The estimate of $\widehat{\alpha }$ is 1.2. The estimate of $\widehat{\beta }$ is $\underset{\_}{\frac{28}{\Gamma \left(1.2\right)}}$.

Explanation of Solution

Calculation:

First, put $n=20$, $\overline{x}=28.0$ and ${\displaystyle \sum x_i{}^2}=16,500$ in:

$\begin{array}{c}\frac{\frac{1}{n}{\displaystyle \sum _{i=1}^n{X}_i{}^2}}{{\overline{X}}^2}=\frac{\Gamma \left(1+\frac{2}{\widehat{\alpha }}\right)}{{\left[\Gamma \left(1+\frac{1}{\widehat{\alpha }}\right)\right]}^2}\\ \frac{\Gamma \left(1+\frac{2}{\widehat{\alpha }}\right)}{{\left[\Gamma \left(1+\frac{1}{\widehat{\alpha }}\right)\right]}^2}=\frac{\frac{16,500}{20}}{{\left(28.0\right)}^2}\\ =\frac{825}{784}\\ =\mathrm{1.0523.}\end{array}$

Now, taking reciprocal of both sides of the above equation,

$\begin{array}{c}\frac{{\left[\Gamma \left(1+\frac{1}{\widehat{\alpha }}\right)\right]}^2}{\Gamma \left(1+\frac{2}{\widehat{\alpha }}\right)}=\frac{1}{1.0523}\\ =0.9503\\ \approx \mathrm{0.95.}\end{array}$

It is given in hint that:

$\frac{{\left[\Gamma \left(1.2\right)\right]}^2}{\Gamma \left(1.4\right)}=0.95$.

As a result,

$\frac{{\left[\Gamma \left(1+\frac{1}{\widehat{\alpha }}\right)\right]}^2}{\Gamma \left(1+\frac{2}{\widehat{\alpha }}\right)}=\frac{{\left[\Gamma \left(1.2\right)\right]}^2}{\Gamma \left(1.4\right)}$.

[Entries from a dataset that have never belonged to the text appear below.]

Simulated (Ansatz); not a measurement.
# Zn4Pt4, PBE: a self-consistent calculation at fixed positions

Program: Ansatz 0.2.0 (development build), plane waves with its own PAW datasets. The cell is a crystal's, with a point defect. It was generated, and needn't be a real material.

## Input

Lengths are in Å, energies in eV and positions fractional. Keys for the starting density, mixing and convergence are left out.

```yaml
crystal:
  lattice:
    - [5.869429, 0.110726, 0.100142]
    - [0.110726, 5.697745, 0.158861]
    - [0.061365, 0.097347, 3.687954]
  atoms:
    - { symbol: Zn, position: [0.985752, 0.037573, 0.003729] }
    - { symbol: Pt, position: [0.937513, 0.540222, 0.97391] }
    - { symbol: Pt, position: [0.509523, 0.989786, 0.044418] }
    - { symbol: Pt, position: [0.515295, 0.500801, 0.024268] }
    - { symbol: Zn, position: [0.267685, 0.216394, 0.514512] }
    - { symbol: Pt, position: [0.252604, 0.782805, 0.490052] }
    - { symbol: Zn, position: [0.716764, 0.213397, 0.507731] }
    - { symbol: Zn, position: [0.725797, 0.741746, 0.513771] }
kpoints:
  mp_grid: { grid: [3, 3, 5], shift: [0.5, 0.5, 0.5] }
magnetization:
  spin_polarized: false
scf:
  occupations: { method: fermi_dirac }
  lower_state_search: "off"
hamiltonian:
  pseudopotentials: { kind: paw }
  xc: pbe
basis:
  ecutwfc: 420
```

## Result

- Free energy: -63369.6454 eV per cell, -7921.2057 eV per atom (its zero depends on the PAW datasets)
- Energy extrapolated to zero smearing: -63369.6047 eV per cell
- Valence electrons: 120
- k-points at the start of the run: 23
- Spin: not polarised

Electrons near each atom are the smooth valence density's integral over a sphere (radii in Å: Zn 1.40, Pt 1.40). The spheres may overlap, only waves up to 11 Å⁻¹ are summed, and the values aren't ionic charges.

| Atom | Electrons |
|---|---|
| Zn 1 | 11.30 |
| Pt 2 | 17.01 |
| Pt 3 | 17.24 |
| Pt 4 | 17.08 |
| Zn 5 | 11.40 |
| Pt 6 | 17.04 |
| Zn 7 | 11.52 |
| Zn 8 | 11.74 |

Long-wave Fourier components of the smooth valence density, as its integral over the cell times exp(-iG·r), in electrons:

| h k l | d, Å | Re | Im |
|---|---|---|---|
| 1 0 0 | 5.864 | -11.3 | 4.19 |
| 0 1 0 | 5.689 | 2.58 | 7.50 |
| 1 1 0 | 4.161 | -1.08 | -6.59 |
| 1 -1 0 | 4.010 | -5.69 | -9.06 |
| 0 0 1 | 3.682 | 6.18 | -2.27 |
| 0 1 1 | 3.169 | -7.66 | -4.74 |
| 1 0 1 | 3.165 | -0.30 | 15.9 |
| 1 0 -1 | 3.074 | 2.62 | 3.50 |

The above equation is an identity, indicating that:

${\left[\Gamma \left(1+\frac{1}{\widehat{\alpha }}\right)\right]}^2={\left[\Gamma \left(1.2\right)\right]}^2$, and,

$\Gamma \left(1+\frac{2}{\widehat{\alpha }}\right)=\Gamma \left(1.4\right)$.

From the second equation,

$\begin{array}{c}1+\frac{2}{\widehat{\alpha }}=1.4\\ \frac{2}{\widehat{\alpha }}=1.4-1\\ =0.4\\ \widehat{\alpha }=\frac{2}{0.4}\end{array}$

$=\underset{\_}{5}$.

Substitute $\widehat{\alpha }=5$ and $\overline{x}=28.0$ in the expression for $\widehat{\beta }$:

$\begin{array}{c}\widehat{\beta }=\frac{\overline{X}}{\Gamma \left(1+\frac{1}{\widehat{\alpha }}\right)}\\ =\frac{28}{\Gamma \left(1+\frac{1}{5}\right)}\\ =\frac{28}{\Gamma \left(1+0.2\right)}\\ =\underset{\_}{\frac{28}{\Gamma \left(1.2\right)}}.\end{array}$